San Francisco will have to do without Hetch Hetchy water for the next 2 months

The main water supply for San Francisco and other Bay Area cities will be cut off for the next two months starting today due to safety inspections.

Officials have drained Mountain Tunnel and are now ready to survey and make necessary repairs to the 100-year old artery. It connects Bay Area faucets to the Hetch Hetchy Reservoir in Yosemite National Park, which provides San Francisco and the Northern Peninsula with 85 percent of its water. The 19 mile artery is at risk of collapsing.

Typically San Francisco receives 15 percent of its water from local reservoirs, including the San Andreas and Crystal Springs Reservoirs. KTVU's Tara Moriarty visited the Harry Tracy

Water Treatment Plant in San Bruno where normally the facility treats and cranks out 40 million gallons of water but today, it was producing twice that amount.

"This is where the 80 million gallons is coming in right now," said Betsy Lauppe Rhodes, a spokesperson for the SF Public Utilities Commission, as she pointed to an underground mini Niagara Falls of sorts. The plant has been preparing for months for the Mountain Tunnel closure by upgrading its filter systems.

"We've got plenty of water in our local reservoirs and so customers are going to turn on their tap and they're really not going to notice a difference," explained Charles Sheehan of the SFPUC. "We're going to be conducting an assessment [of the Mountain Tunnel] to see if we need to build a new tunnel in the future or if we need to periodic shutdowns each year to do repairs and upgrades,"

The inspection to the Mountain Tunnel is critical as a collapse in the system could take $270 days and cost more than $100 million to repair. To replace the artery entirely, it would cost $620 million.

The pipeline normally closes for maintenance for one month each year, but the last time it closed for two months was in 1980. That time the shutdown was also due to an inspection and things went smoothly.

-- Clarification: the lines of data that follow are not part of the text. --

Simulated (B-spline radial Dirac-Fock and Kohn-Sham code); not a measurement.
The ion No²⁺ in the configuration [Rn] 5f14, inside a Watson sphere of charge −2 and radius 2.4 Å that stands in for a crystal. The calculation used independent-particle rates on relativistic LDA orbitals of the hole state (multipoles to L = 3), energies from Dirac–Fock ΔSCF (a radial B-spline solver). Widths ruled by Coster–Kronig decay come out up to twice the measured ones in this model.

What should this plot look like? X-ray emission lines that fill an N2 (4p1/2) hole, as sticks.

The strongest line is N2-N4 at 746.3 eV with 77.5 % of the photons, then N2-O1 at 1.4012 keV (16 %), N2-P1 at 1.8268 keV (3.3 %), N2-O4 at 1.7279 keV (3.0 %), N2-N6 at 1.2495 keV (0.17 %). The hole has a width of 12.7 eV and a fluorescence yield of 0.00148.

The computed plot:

For now, SFPUC officials say treatment plants in San Bruno, Sunol and Half Moon Bay will pump out 150 million gallons of clean water each day to compensate for the loss of Hetch Hetchy's stores.

There are fish and other wildlife that inhabit the local reservoirs but added filters to the treatment plants should alleviate any discernable differences in the quality or taste of the water.